Yes it's a totally different debate... I think you're asking the wrong question though. We have evolved as omnivores as have many other mammals. Meat eating is so prevalent in the animal world and it's such an integral part of evolved human behaviour that you need to make a conscious decision not to eat meat. I think people choose this behaviour because of a particularly refined sense of morality and an advanced understanding of the concept of consciousness in other minds and other species. But this is - quite understandably I think - the exception rather than the rule at this point in our cultural development. I don't particularly want to be jumped on and pummelled to death by vegetarians here, I'm not condoning meat eating, just as ever attempting to understand...

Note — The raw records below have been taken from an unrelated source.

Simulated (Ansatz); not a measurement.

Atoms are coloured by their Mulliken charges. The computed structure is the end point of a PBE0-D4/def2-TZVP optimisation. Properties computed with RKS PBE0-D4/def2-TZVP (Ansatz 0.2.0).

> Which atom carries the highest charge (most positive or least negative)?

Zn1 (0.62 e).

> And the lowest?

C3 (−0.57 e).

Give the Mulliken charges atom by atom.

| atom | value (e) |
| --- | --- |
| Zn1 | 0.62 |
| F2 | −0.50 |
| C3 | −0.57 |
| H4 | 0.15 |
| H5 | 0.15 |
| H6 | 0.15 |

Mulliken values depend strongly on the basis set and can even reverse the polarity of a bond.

I can't forsee ever joining the armed forces. I'd be quite prepared to kill to save my own life, or to save the life of someone else who was being threatened, but I don't think I'd have the heart to kill someone who posed an indirect threat. For example, while I could understand the moral justification for going to war with Germany in 1939, I don't think I could have participated. I'd be killing conscript soldiers, not Nazis. I think the use of violence is one of the most complicated moral questions that we can ever face. When does the end justify the means? It becomes even more complicated when nationality and politics enters the mix though.
no matter what the circumstances were, i couldn't kill anyone. even if it was to save someone elses or my own life. How would that make it right, if i were to kill them? because then i'd be doing exactly the same thing that they were gonna do. another thing, i don't believe it's my place to alter the pattern of someone else life, i don't think any human has the right to say whether another one lives or dies... if someone was pointing a gun at me and shot me, well then, they've shot me. Sure i'd probably do something in self-defence, but i could never, ever kill or attempt to kill another person.
Going back to the experience of my grandfather. He spent some time guarding German prisoners of war, most of them were just grateful to be away from the conflict and they'd often swap trinkets and memorabilia with each other. I think my Grandad aquired a couple of cap badges. Another story he tells is how they often handed their guns over to POWs while climbed into the back of a truck and then grabbed them back again when they were all onboard. He often commented on just how pleasant they all were.
I don't think I ever would. I refer to myself as a pacifist, although I do recognise certain situations when war is the lesser of two extreme evils. But even in those circumstances, I don't think I'd be able to pick up a gun and shoot an anonymous soldier fighting for the other side on the command of a superior. What of their family? Of their loved ones hoping for the day they'll come home? When you kill a soldier in battle, you do not know them, nor their own views on the war, especially since many armies still use conscripts. It's simply kill or be killed to achieve a certain objective. And when you do kill, you don't just destroy one person's lives, but the lives of everyone who cared about that person. Lives are so easily ripped apart, but it is much harder to piece them back together. Could I trust my own judgement to know that doing that was right and for a higher purpose, even if the cause itself seemed to be so? I don't think so....
On a more serious note, at the peace rally in Trafalgar Square yesterday, I heard the mother and daughter of a British soldier killed in Iraq speak. By the end of the daughter's speech there were tears rolling down my cheeks. We hear of these cases because we live in the west. Just because we don't know the damage our soldiers are causing to countless Iraqi families, doesn't mean that they don't exist, or don't matter. No, I could never inflict that kind of pain upon them....
I think this is part of the problem. I don't believe those that advocate violence have any understanding of what it actually entails. I struggle with the idea of military intervention even where there's a strong moral case for it. It's all very well to intellectually support the use of violence, but could you look into a woman's eyes as she cradles the bloody remains of her dying child and tell her that the ends justify the means? I know I couldn't.